Accessing a single table

When reading from a table, the get_batch method returns a dictionary. The columns of the table form the keys of this dictionary, and the values are tensorflow placeholders for batches of each column. If one of the columns has a compound datatype, then its corresponding value in the dictionary will itself be a dictionary. In this way, recursive compound datatypes will give recursive dictionaries.

For example, if your table just had two columns, named label and data, then you could use:

table_batch = reader.get_batch(
    path = '/path/to/table',
    cyclic = True,
    ordered = False
)

label_batch = table_batch['label']
data_batch = table_batch['data']

If your table was a bit more complicated, with columns named label and value. And the value column has a compound type with fields named image and lidar, then you could use:

table_batch = reader.get_batch(
    path = '/path/to/complex_table',
    cyclic = True,
    ordered = False
)

label_batch = table_batch['label']
value_batch = table_batch['value']

image_batch = value_batch['image']
lidar_batch = value_batch['lidar']

Using a FIFO queue

Copying data to the GPU through a feed_dict is notoriously slow in Tensorflow. It is much faster to buffer data in a queue. You are free to manage your own queues, but a helper class is included to make this task easier.

# As before
array_batch_placeholder = reader.get_batch(
    path = '/h5/path',
    cyclic = True,
    ordered = False)
array_batch_float = tf.to_float(array_batch_placeholder)

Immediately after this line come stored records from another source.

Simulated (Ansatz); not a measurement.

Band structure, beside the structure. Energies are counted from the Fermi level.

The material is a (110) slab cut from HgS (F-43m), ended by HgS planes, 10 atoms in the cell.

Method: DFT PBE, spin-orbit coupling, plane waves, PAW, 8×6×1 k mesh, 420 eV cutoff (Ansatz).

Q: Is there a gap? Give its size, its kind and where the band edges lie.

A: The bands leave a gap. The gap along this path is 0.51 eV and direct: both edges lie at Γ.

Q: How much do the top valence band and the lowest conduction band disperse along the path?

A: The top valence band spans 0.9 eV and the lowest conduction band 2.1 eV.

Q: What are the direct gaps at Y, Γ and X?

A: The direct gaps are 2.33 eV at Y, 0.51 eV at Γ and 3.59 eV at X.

# Now we create a FIFO Loader
loader = reader.get_fifoloader(
    queue_size = 10,              # The maximum number of elements that the
                                  # internal Tensorflow queue should hold.
    inputs = [array_batch_float], # A list of tensors that will be stored
                                  # in the queue.
    threads = 1                   # The number of threads used to stuff the
                                  # queue. If ordered access to a dataset
                                  # was requested, then only 1 thread
                                  # should be used.
)

# Batches can now be dequeued from the loader for use in your network.
array_batch_cpu = loader.dequeue()
result = my_network(array_batch_cpu)

with tf.Session() as sess:

    # The loader needs to be started with your Tensorflow session.
    loader.start(sess)

    for i in range(N):
        # You can now cleanly evaluate your network without a feed_dict.
        sess.run(result)

    # It also needs to be stopped for clean shutdown.
    loader.stop(sess)

# Finally, the reader should be closed.
reader.close()

Non-cyclic access

If you are classifying a dataset, rather than training a model, then you probably only want to run through the dataset once. This can be done by passing cyclic = False to get_batch. Once finished, the internal Tensorflow queue will throw an instance of the tensorflow.errors.OutOfRangeError exception to signal termination of the loop.

This can be caught manually with a try-catch block:

with tf.Session() as sess:
    loader.start(sess)

    try:
        # Keep iterating until the exception breaks the loop
        while True:
            sess.run(result)
    # Now silently catch the exception.
    except tf.errors.OutOfRangeError:
        pass

    loader.stop(sess)

A slightly more elegant solution is to use a context manager supplied by the loader class:

with tf.Session() as sess:
    loader.start(sess)

    # This context manager suppresses the exception.
    with loader.catch_termination():
        # Keep iterating until the exception breaks the loop
        while True:
            sess.run(result)

    loader.stop(sess)

Start stop context manager

In either cyclic or non-cyclic access, we can use a context manager to start and stop the loader class.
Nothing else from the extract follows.